If Governor Terry Branstad signs this bill into law as expected, it will lower the minimum wage in Johnson, Linn, Polk and Wapello counties to $7.25 — as well as Lee County, which voted today to raise the wage by $0.95.
“I don’t think any of the Johnson County Supervisors are happy about it. It’s a devastating loss of local control. Minimum wage has not been increased since 2008,” Johnson County Supervisor Mike Carberry said. “Nobody can survive on $7.25.”
According to the Iowa Policy Project’s study on the cost of living in Iowa, even childless young couples and single people working full time require well above $7.25 to meet their basic needs without relying on government assistance. For a single parent with two children, the number jumps to $26 per hour. Affordable Care Act subsidies help these numbers somewhat, but they are still well above $7.25.
According to the report, two Iowa parents working full time with two children and ACA subsidies both have to make over $15 per hour to meet their family’s basic needs — which is enough as long as those parents never take days off, can schedule work for the times when their kids are in school, eat every meal at the cost of the USDA Low-Cost Family Food Plan, use home-based childcare and make no purchases except necessary household items, clothing, rent, transportation, utilities and telephone service.
“There were a number of people who had really benefited statewide from those increases in the minimum wage. So I’m really sad for those families,” Johnson County Supervisor Rod Sullivan said. “In terms of good governance, I think it’s just really wrong for the state to take away local control in all these areas.”
All Republican senators voted in favor of HF 295 and all Democrats opposed it, plus the state senate’s lone independent, Sen. David Johnson (Ocheyedan). Branstad has said he’d like to see a statewide wage increase, but no legislation has been introduced to raise it.
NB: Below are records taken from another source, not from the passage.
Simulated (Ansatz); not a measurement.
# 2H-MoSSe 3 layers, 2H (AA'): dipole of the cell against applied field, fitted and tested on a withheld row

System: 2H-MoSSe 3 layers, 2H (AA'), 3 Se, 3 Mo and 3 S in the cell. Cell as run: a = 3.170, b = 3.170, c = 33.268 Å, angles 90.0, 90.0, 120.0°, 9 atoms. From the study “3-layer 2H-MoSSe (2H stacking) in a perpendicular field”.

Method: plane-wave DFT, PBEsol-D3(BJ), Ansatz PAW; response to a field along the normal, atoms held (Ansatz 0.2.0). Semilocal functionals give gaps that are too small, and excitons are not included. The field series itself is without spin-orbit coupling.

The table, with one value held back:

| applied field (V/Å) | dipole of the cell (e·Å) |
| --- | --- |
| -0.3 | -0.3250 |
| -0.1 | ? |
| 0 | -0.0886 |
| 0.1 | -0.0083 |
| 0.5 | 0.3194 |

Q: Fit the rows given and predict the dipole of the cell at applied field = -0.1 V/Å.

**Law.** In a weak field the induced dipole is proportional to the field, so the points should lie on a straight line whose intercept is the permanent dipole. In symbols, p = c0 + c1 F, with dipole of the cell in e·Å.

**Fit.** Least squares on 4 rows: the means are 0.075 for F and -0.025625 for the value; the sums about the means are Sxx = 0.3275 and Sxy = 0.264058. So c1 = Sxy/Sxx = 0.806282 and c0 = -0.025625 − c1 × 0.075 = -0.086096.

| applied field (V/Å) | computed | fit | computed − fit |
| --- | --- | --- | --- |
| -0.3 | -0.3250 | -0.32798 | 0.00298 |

“We would rather have the federal government raise the minimum wage, or the state do it, to a wage that resembles a living wage,” Johnson County Supervisor Mike Carberry said. “If it’s not the federal government or the state government that’s gonna do it, we felt that basically it’s incumbent upon us as Johnson County Supervisors to do what we did, and I still stand behind that and we’re still willing to fight for that increase.”
Carberry and Sullivan said the county may consider legal action to preserve the wage increase. They also said workers whose wages are impacted by this bill could potentially file a class-action lawsuit.
Sullivan said a class-action suit might be asking a lot of low-wage workers. “When you’re working a couple jobs and making eight bucks an hour and trying to take care of all the things that life throws at you, it’s hard to have another thing, ‘Oh yeah, let’s do this lawsuit too.'”
Carberry said that with the highest cost of living in the state, Johnson County should be able to raise wages to match. He encourages Iowans who oppose HF 295 to contact Gov. Branstad as soon as possible and urge him not to sign the bill. Sullivan said he plans to focus on the next election cycle, and elect legislators who will reverse this decision.
“I’m just gonna hope that the future is a little more friendly toward low income folks. We’re living in a world right now where it’s hard to be poor. There are a lot of factors that wanna keep you poor and make sure that you stay poor, and it’s not easy,” Sullivan said. “Some day things will come around and we’ll get an opportunity to take back the legislature and hopefully we can do something about it.”
“We’re hoping that the market will continue to hold strong and that those workers won’t get a decrease back to $7.25,” Carberry said.
The Center for Worker Justice of Eastern Iowa is interviewing Johnson County business owners, asking them to commit to keeping wages at the current county minimum of $10.10. If you are an employer that wants to be included in this list, contact firstname.lastname@example.org or email@example.com. If you want to support businesses that are willing to continue paying the current county minimum wage, check the Center for Worker Justice’s Facebook page, where a list will soon be available.
“As consumers you can always use your buying power to reward businesses that do pay employees well,” Sullivan said.